Jokes and Hermeneutics

I’ve been wanting for some years to write an article developing the fairly simple point that all texts depend on things that are not in the text for their meaning. Jokes are among the best examples of this. What makes a joke funny is usually something that is not stated explicitly in the joke. If you don’t have the requisite outside knowledge, you don’t get some “partial meaning” of the joke; you don’t get the joke at all.

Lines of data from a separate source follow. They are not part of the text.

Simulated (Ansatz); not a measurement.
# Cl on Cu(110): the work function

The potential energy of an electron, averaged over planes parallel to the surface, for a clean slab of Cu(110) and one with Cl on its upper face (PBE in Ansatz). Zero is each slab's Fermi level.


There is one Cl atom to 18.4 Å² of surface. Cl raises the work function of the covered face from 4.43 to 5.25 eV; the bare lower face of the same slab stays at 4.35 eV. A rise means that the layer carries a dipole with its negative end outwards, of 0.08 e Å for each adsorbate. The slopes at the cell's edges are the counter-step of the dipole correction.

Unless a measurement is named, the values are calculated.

This occurred to me while watching Shrek , which I have since argued is a “goldmine of hermeneutical insight.” I also recognized a related phenomenon in drama, especially drama that depends on structural ironies, like Oedipus the King . The actual meaning of Oedipus’s statements depends on knowledge that no one in the play possesses, though the audience does possess it. In the larger context that the audience has, Oedipus’s statements are ironic, though he does not intend them to be so. Yet, they are objectively ironic, given his situation, and missing the irony means missing a large part of the meaning of his words. Obviously, meaning depends here on knowledge that neither the “author” (speaker) nor the text communicates directly.

Explaining this point to my 15-year-old son this evening, I had the idea of a Borgesian story about a quixotic (of course) writer who set out to write a text that depends on nothing outside the text. He commits suicide or something, in despair at the infinite task he set himself.